FUTURE-DRAINAGE: Ensemble climate change rainfall estimates for sustainable drainage

Lead Research Organisation: Newcastle University
Department Name: Sch of Engineering

Abstract

The new climate projections from the UK have just been released and as part of this, next year, there will be the release of outputs from a number of very high resolution climate models across the UK. These models are able to represent the daily cycle of rainfall, and rainfall characteristics like intensity, duration and frequency of occurrence, much better than coarser resolution models that have been used previously and can therefore help us to understand how short-duration intense rainfall events and flash floods might change in the future. Here we propose to couple them, for the first time, with new, high-resolution flood models for small rapid response catchments, like Boscastle, or urban areas that suffer from flash floods. Together they will be used to update guidance for urban drainage design and methods for urban surface water flood risk assessment in the UK: priorities identified in the National Flood Resilience Review (2016) and restated in the UK Adaptation Sub-Committee's UK Climate Change Risk Assessment 2017 Synthesis Report: Appendix on Urgency Scoring Tables which identified "Risks of sewer flooding due to heavy rainfall" as an area where "more action is needed to deliver sustainable drainage systems, upgrade sewers where appropriate and tackle drivers increasing surface runoff (e.g. impermeable surfacing in urban areas)." This will include new 'uplifts' that can be applied to design storm events to represent climate change effects on storms and recommendations on the updates of existing methods and tools used to tackle surface water flooding.
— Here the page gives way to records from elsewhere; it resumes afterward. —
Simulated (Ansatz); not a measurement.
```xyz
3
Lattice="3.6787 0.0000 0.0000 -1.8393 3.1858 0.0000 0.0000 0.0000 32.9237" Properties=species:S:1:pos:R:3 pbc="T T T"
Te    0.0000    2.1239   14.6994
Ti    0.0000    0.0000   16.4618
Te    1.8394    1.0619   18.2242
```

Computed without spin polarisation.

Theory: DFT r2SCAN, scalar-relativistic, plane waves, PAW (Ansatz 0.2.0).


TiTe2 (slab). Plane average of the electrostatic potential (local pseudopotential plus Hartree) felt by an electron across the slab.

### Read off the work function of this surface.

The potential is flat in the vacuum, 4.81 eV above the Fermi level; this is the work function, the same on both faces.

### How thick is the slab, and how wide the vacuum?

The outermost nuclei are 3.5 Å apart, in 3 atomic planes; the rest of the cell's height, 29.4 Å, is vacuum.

FUTURE-DRAINAGE will add to the evidence-base for the UK Climate Change Risk Assessment and the National Adaptation Programme; and is aligned with the UK Government's 25 Year Environment Plan (2018), specifically the goal of reducing risk of harm from environmental hazards and of adapting to climate by improving climate resilience in the UK. The importance of revised rainfall uplifts and new guidance for UK urban drainage design and urban flood resilience is evidenced in the letters of support our project team has solicited from UK water and sewerage companies, the Scottish Environment Protection Agency and informal support from the Environment Agency who considers the work is of particular relevance to applications in surface water management and design of storm water systems. Therefore, FUTURE-DRAINAGE will deliver nationally important research outputs for uptake by government agencies and industrial sectors to improve climate change adaption and resilience in the UK.

Planned Impact

Building upon our strong track-record of collaborations with a wide range of stakeholders and project partners in previous NERC-funded Climate Resilience research, we have taken care to work closely with the various communities who will directly benefit from our research in building the Case for Support for this proposal. We will continuously engage with this community throughout the project.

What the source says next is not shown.